An excellent book to recommend and some thoughts on things

john grigg (
Mon, 02 Aug 1999 14:00:54 PDT

Hello everyone,

I am a third of the way through "Inherit the Earth" by Brian Stableford and must say it is a terrific novel! It is set in the 22nd century on earth in a world where nanotech (known as internal technology or IT) has greatly extended lives though emortality has not yet arrived.

The main character is the son and heir of a biotech Bill Gates who supposedly saved humanity from a terrible plague. Imagine having bank accounts with BILLIONS waiting for you and not dipping into them! To show his contempt for his dad the main character does that.

I will not spoil the plot but I will say that it is a very fleshed out universe that Stableford creates that seems so possible one day. The characterization and insights into human nature are excellent but then if you are familiar with Brian Stableford this will not surprise you.

I do think that by the 22nd century we will be more advanced then Stableford projects on nanotech but that is a minor quibble over a novel that everyone on this list should definitely read. "The First Immortal" was good but David Halperin just does not have the writing abilities of a master like Stableford.

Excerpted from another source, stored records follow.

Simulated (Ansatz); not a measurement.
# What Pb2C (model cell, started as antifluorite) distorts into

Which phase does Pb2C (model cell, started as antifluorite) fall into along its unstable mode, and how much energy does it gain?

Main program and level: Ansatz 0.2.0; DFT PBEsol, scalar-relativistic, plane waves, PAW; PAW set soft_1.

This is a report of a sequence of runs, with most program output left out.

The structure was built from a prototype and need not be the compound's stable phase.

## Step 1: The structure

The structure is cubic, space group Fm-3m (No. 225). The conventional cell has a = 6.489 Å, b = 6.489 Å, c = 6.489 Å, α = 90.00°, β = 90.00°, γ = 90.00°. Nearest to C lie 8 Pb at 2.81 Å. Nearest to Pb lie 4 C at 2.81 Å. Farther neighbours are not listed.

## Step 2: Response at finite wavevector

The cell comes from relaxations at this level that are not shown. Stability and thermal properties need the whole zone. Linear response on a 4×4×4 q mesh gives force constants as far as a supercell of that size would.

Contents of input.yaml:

I suppose it will forever be a popular topic on this list as to whether we can trust and peacefully co-exist with our "mind children" in whatever forms they take. Of course the plot of the "Terminator" films come to mind as I write this. One reason for nuclear disarmament may be so such weapons are not available for renegade A.I.'s to hack into and take control of. But with nano and biotech it does not ultimately matter I think.

If we compare bringing A.I.'s into the world and programming them to parenting human children I would say we must be good moral examples to them. What a concept!! Could the human race manage that one? could even the United States? What will an A.I. think of our exploitation of third world nations to keep our economy chugging happily along?? Scarily, they may decide to follow our example.

Perhaps the A.I.'s will take a paternal take on humanity and will even let us think we are in charge when actually to a large extent they really are. Sort of like a marriage where both partners have their own spheres of influence. Programming A.I.'s to "behave" may be hard but perhaps we can give them some sort of moral compass to govern themselves.

If a major conflict does come to be a humanity just narrowly wins I could see our A.I.'s being greatly scaled back in terms of ability to self-govern and general capabilities which would slow down human progress and growth certainly. Whether we won a war with our own machines would I think be largely determined by the point at which our machines chose to rebel. I would think A.I.'s would be sure of success before turning against us.

But a single renegade A.I. might be enough to give humanity the necessary scare to radically alter course. But we could go the way of the "Dune" novels and use human computers (mentats) to do some of what machines had done before. I doubt the "Dune" model could ever replace powerful A.I.'s though!

I have read posts about how to avoid the A.I. problem we should use uploading of human minds. And to make that even safer to upload simultaneously a number of honorable individuals so no one or small clique can suddenly seize power. There is a logic to all of this though we must remember that when dealing with human beings we will have the same problems probably with uploads that we do with people down here right now! But at least it will be a known commodity...the human condition.

On the topic of how to utterly exterminate a race of intelligent beings that have colonized a large area of space I would think back to the Larry Niven story "World of Ptavvs" where one race eons ago ruled with an iron hand all the other races of our galaxy. They did this by a telepathic mind control power native to their race that they could mechanically amplify. Now I realize psi is a very debatable issue but I thought the concept here was fascinating. Do not read further if you do not want the plot revealed to you.

A slave race that were masters of bio-engineering created a semi-sentient lifeform that could when it wanted be immune to the mind control and in the guise of a servant class put them in almost every ship and home of the slavemasters. When the signal was given these creatures rended to bits the alien overlords who tried unsuccessfully to their horror to fend them off psionically.

But in the homeworld the alien overlords had a secret doomsday weapon and before they were all killed it was activated. This device sent a hugely magnified message of telepathic compulsion to every intelligent being in our galaxy. The message was "kill yourself!" When the dust settled every slaver and slave was dead with the semi-sentient killing machines to wander about the ruins. Eons later according to the story humanity and other races came to be.

I found the story fascinating as an example of how one very powerful race could be overthrown by others. The slavers had before enslaving other races enslaved the members of their own race with little or no telepathic power and the whole culture was based on this so it seemed only natural to do this to those they encountered in space.

The story has a lone survivor of the race in "time-stop" stasis who uses his powers on the human crew of a spaceship. But the wily onboard A.I. is immune and takes him out! The tiger-like Kzinti are also a part of the story and you would not to be a Kzinti telepath; talk about social pariahs!

It was ages ago I read the story but I very much enjoyed it. So I present it as a fictional example for the extinction topic. Even though psi like I said is highly debatable.

I want to say how much I enjoy reading the list. I have learned a great deal. I am very appreciative of all the great advice I got on ways to improve my brain function. I look forward to the Textropian timeline when it is completed. I still havn't given up on the thought of attending the Extro. Take care everyone.